PYONGYANG: On New Year’s Day, usually customs at the North Korea-China border is at its busiest, but this year has seen a marked decline in activity. This is because North Korean customs officials have been demanding too many presents from local traders conducting business with China, creating a dip in supply passing through the border.
“These days is when the customs office is supposed to be busy with products coming through for the New Year, but things are quiet,” a source based in North Hamkyung Province told.
“This is because of the burdensome ‘homework’ trading companies have received from customs officials.”
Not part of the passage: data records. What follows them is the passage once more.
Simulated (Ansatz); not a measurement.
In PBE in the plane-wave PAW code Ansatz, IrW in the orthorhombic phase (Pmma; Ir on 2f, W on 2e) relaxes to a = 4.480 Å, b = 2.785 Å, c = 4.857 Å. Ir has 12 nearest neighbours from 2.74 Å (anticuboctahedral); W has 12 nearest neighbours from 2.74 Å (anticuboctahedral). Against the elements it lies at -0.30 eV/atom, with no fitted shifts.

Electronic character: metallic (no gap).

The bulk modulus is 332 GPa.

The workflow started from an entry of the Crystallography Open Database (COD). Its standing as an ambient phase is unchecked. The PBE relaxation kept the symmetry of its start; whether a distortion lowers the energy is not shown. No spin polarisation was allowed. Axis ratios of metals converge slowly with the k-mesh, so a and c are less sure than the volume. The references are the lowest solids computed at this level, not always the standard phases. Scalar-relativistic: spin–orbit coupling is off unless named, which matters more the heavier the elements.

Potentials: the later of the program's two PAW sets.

The so-called “homework” refers to individual requests security officials make to traders working with various Chinese companies in return for expedited meetings and preferential treatment when doing business in the future. Included in these requests are expensive liquor, snacks, and fruit that are sometimes demanded in loads comprising dozens of boxes. In extreme cases, they even ask for computers, television sets, and other high-end electronics, according to the source.
The items collected from this “homework” are then offered up to provincial Party cadres and security officials as bribes. What one offers up at the beginning of the year can determine the tenor of his or her next 365 days, so customs and security officials bend over backwards to order these “presents” from traders.
“The officials have been swarming around traders whenever they appear, asking, ‘How about doing some homework for customs?’ and then writing down a long list of their requests.” according to the source. “If you deny their request for free gifts, the next time they pass through customs, it always comes back and bites them,” he explained.
Ordinarily, North Korean trading companies receive approval for meetings with Chinese firms each quarter through the provincial security unit, which usually takes at least one or two months to process the request. However, during this period around the Solar New Year, those who have done their “homework” are granted one or two special meetings– without the need for permission or lengthy processing times– highlighting why many traders have no choice but to bite the bullet when it comes to these requests, according to the source.
Because of the excessive burden from customs officials, traders even propose to their Chinese counterparts that they hold meetings and reopen trade after the New Year’s holiday. “Chinese traders who are familiar with North Korean customs don’t even show up at customs ahead of the holidays,” he concluded.